"You can visit my website…"
That’s the catchphrase of the 21st-century politician, a handy response to any request for details about their positions and policy proposals – maybe they fear putting an audience to sleep, or perhaps they simply haven’t memorized them yet.
Just how many people take your average candidate up on the offer is another matter.
Jeffry Gramlich, a professor of financial accounting at USM, is one of the few people who can be counted on to wade through the many particulars now online. But even he is keenly aware of the shortcomings of all this transparency.
In August, Gramlich took the tax plans of both Republican presidential nominee John McCain and Democrat Barack Obama, straight from their websites and speeches, and consolidated the information into an article for Knol, a Google-run knowledge base authored exclusively by experts and academics.
His summary, an effort to simplify and contrast the two candidates’ plans, rounded out at around 3,200 words.
"It turned into a relatively lengthy document," he says. "Most people I know, their eyes kind of glazed over."
Shortly after publishing the first draft, he was having coffee in the Old Port with friend Chris Houle, CEO of the Maine database software company Quantrix, when it occurred to them that the web offered more opportunities to make this information accessible – and relevant – to average citizens.
The result of that epiphony is a collaboration between Gramlich and the software maker, now up at electiontaxes.com. It is essentially a calculator, imbued with just about all the specifics of how each candidates plans to modify the tax code should they enter the Oval Office in 2009.
The tool allows anybody to enter in their own financial information, and immediately see how their taxes might be impacted by an Obama or McCain administration.
"I was confused, because both of them said they were going to save me taxes," said Gramlich. "I wanted to figure it out."
He won’t say which man turned out to be telling him the truth. But the Knol paper that informs the site’s algorithm makes some pretty clear distinctions between the two candidates’ plans: McCain favors accross-the-board tax cuts that primarily benefits the highest earners; Obama will only lower taxes for those earning less than $250,000 a year, raising them for those above that line, and his cuts will primarily benefit those with children.

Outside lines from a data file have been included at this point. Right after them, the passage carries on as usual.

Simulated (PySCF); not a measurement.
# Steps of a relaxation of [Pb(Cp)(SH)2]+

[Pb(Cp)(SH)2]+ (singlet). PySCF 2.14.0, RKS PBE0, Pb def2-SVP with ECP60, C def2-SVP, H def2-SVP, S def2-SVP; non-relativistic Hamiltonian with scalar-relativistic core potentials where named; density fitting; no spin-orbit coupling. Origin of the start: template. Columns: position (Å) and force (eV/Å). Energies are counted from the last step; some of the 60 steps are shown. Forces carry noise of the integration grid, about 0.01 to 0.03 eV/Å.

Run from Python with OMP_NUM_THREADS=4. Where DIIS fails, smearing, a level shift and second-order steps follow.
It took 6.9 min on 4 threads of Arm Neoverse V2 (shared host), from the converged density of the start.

The project has garnered a fair amount of press across the country; Quantrix reported 200,000 hits in the first 24 hours alone. Gramlich points out that the site has been getting a significant number repeat visitors, who for whatever reason have found themselves curious about different income levels over the past week.
Neither of the two major presidential campaigns will comment on the site, letting their own documents and a recent squabble at the first debate speak for themselves (neither the debate nor the recent Wall Streeet crisis has warranted an update to the application.)
But Gramlich takes the lack of any official refutations and the feedback he’s received from users as a testament to how non-partisan his goals are. Not that there has been any lack of complaining – many of the 15,000 comments posted at press time accuse the site of serious bias against the poster’s preferred candidate.
For his part, Gramlich sees any bias as strictly in the eye of the beholder.
"The main thing for me and Quantrix is that it does the right job," Gramlich says. "It makes no difference to me which candidate comes out ahead."